Though Arizona Sen. Kyrsten Sinema certainly sent shockwaves last week by announcing her departure from the Democrat Party and registering as an independent, the Biden White House has downplayed the significance of the switch, declaring the majority effectively unchanged by the move, as Fox News reports.

The renegade lawmaker revealed her decision via Twitter and also in a lengthier op-ed penned for the Arizona Republic, prompting much speculation about how it might affect the fortunes of her now-former party going into the new Congress come January.

Biden unbothered

Though losing such a high-profile party member might seem to be a jarring development for any sitting president, the Biden White House swiftly issued a statement in the wake of Sinema's declaration emphasizing its lack of concern over any negative legislative ramifications.

White House press secretary Karine Jean-Pierre articulated the administration's reaction to the turn of events, saying, “Senator Sinema has been a key partner on some of the historic legislation President Biden has championed over the last 20 months, from the American Rescue Plan to the Bipartisan Infrastructure Law, from the Inflation Reduction Act to the CHIPS and Science Act, from the PACT Act to the Gun Safety Act to the Respect for Marriage Act, and more.”

Jean-Pierre added, “We understand that her decision to register as an independent in Arizona does not change the new Democratic majority control of the Senate, and we have every reason to expect that we will continue to work successfully with her.”

That expectation on the part of the White House appeared justified over the weekend, given Sinema's insistence that she had no plans to caucus with Republicans, as Fox News noted separately.
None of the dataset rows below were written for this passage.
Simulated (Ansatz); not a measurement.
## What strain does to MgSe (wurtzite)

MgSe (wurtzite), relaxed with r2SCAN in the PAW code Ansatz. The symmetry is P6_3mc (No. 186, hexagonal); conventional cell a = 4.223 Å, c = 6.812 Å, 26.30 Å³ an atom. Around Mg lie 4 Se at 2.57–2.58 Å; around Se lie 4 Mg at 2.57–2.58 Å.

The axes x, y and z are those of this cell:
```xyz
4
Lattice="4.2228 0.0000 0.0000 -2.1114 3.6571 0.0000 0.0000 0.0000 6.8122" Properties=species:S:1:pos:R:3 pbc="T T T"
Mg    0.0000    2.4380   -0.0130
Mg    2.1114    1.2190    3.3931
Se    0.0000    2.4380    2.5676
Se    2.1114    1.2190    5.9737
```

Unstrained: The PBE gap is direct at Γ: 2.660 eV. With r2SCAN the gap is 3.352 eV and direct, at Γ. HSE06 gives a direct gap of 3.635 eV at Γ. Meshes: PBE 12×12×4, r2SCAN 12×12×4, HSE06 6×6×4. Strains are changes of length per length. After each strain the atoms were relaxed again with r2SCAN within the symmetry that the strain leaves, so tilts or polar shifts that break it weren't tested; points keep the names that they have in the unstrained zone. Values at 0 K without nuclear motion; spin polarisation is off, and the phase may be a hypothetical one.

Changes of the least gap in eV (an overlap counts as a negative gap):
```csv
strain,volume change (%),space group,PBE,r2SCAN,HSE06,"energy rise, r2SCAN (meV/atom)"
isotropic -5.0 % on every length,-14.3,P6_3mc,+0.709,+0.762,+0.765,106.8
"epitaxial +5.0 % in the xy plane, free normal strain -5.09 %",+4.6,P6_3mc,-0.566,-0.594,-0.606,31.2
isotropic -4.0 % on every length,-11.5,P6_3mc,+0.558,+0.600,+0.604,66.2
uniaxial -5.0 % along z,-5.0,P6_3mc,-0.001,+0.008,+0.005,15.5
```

“I don't anticipate that anything will change about the Senate structure. I intend to show up to work, do the same work that I always do, I just intend to show up to work as an independent,” Sinema stated.

Negligible effects predicted

Sinema's apparent plan to remain part of the Democrat caucus was certainly welcome news to Senate Majority Leader Chuck Schumer (D-NY), as such a scenario would provide him with a 51-seat majority with which to work come January.

Under those circumstances, Democrats would enjoy full control of the upper chamber without having to rely on tie-breaking votes from Vice President Kamala Harris, something that occurred more than once over the course of the past two years when the split was 50-50 between her party and the GOP.

Indeed, as a senior Democrat congressional aide explained to Fox News, “Since the Senate is organized on a majority basis, Democrats would have more power over committees and legislation if the majority is 51 seats. If it's 50-50, the good news is that nothing changes, but that's also not an optimal place for a party officially in control.”

Mixed reactions emerge

The Biden administration's pronounced lack of alarm over Sinema's decision was echoed by a number of voices on the left, including Sen. Jon Tester (D-MT), who discussed the situation with Chuck Todd on NBC's Meet the Press Sunday.

“Look, I was surprised she made the change, but functionally, I don't think that changes the thing. I think we're going to continue doing the same thing that we were doing, whether she was an independent or part of the Democratic caucus, because she's going to continue to caucus with the Democrats,” Tester explained.

Vermont Sen. Bernie Sanders, himself an independent, seemed to shrug off Sinema's switch, though he did indicate his suspicion that it was prompted by potential challengers for her seat from within Arizona.

“The Democrats there are not all that enthusiastic about somebody who helped sabotage some of the most important legislation that protects the interests of working families – voting rights and so forth,” Sanders remarked on CNN. “But for us, I think nothing much has changed in terms of the functioning of the U.S. Senate,” he added.

Despite the efforts of some on the left to minimize the senator's departure from the party, as Fox News noted, ABC political director Rick Klein portrayed it as a “gut punch with real implications for how [Democrats] govern and how they campaign.”

“A natural extension”

Though her colleagues clearly have their own takes on what spurred Sinema to take her leave from Democrat party and the impact her choice may have, the senator herself said it was simply a function of principle.

“In a natural extension of my service since I was first elected to Congress, I have joined the growing numbers of Arizonans who reject party politics by declaring my independence from the broken partisan system in Washington,” Sinema said.

Sinema declared her unwillingness to “bend to party pressure” something that is “rare in Washington,” and in the wake of her departure, many are now wondering whether Sen. Joe Manchin (D-WV) – also known for frequently throwing a wrench into liberal legislative priorities – may follow suit and bolt as well.